A City of Greater Geelong planning officer has
effectively re-written a firm's application for planning permission to make it more
acceptable.
The application came from Caltex franchisee Milemaker Petroleum, which wishes to build and run a service station near the junction of Jetty Road and Portarlington Road, Drysdsale.
The council officer dealing with the application effectively
rewrote it, spending considerable time and expertise to add 6 pages of
amendments and conditions to make the application more acceptable. Objectors
to the application were not offered such time and expertise.
Whose comments count?
As part of rewriting the application, the officer asked four council departments to comment on the application. The Officer’s Report adopts all their
comments. Then the public was asked to comment. At least sixteen local people
objected to the application; no-one supported it. The objections were diverse
and many were raised by several objectors.
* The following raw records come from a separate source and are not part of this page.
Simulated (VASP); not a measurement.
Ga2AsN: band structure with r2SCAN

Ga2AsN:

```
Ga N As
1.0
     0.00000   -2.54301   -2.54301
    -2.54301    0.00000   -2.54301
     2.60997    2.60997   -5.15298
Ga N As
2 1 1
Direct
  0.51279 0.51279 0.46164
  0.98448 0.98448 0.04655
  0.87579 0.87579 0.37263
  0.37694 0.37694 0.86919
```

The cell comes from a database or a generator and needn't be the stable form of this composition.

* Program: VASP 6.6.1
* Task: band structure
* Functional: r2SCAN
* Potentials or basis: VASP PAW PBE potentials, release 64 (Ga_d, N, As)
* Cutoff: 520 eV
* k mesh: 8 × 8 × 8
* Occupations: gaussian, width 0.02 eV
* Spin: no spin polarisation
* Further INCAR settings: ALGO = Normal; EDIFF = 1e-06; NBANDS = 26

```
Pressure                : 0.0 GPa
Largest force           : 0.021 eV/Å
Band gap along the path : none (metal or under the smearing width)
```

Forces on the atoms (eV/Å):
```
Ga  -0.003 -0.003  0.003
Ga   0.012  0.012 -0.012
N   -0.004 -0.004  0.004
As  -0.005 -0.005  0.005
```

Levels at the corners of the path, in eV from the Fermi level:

There were many detailed technical objections, showing
that the application was an inadequate, superficial document. Basic issues such
as safety, pollution and congestion were just skipped over, even though the
application came from a firm that operates many service stations already. The officer addressed some
technical objections in rewriting the application, while dismissing other
objectors’ concerns as wrong or irrelevant.
Re-zoning by
stealth
Many objectors had argued that a service station would be
inappropriate in a Rural Living Zone, inconsistent with a variety of planning
laws and regulations and an eyesore at the town’s entrance. In response, the Officer’s Report (p36) argues that
Rural Living Zone qualities at the site in question are largely compromised by
its proximity to a busy intersection - and that this is also true of neighbouring
properties.
This is rezoning by
stealth. Either the site is in a Rural Living Zone or it isn’t. No such
dissembling marked the council’s response to a recent application by a local
resident to rezone nearby land from Rural Residential to Residential. The
council told him firmly that it didn’t want to lose the rural environment. The recent history of development in the area shows
that had this applicant been a property speculator or an oil company, he would
have received a more favourable response.
Diverse objections dismissed
Other objectors
said that the proposed service station would pose risks of fire, traffic
accidents and pollution; that these risks, together with the lights and noise from
the service station would destroy local amenity (especially if it opens 24
hours/day), inevitably reducing neighbouring property values. Objectors refuted
the need for a third service station in Drysdale, especially one just a few
hundred metres from the existing ones; and asked why there was no
consideration of how the planned Drysdale bypass would affect the junction.
Finally, objectors said that the council had
managed public consultation on the application so badly as to prevent many
people from commenting on it. This charge was compounded when the council
released the 38-page Officer’s Report
on 14 April - just two days before a council Development Hearings Panel is due to decide on the application. This gave objectors – including
those at work - very little time to respond to this lengthy and complex
document.
A clash of
interests
This application highlights a clash of interests. On
one side is the narrow commercial interest of a multinational oil company –
Caltex; on the other side is a local community alarmed by yet another threat to
its green space, its character and its values. The decision on whether to
locate a service station in a Rural Living Zone is 'discretionary', so the
council's Development Hearings Panel can use its discretion to support one side or the other of that clash of
interests. Which will it be - Caltex or community?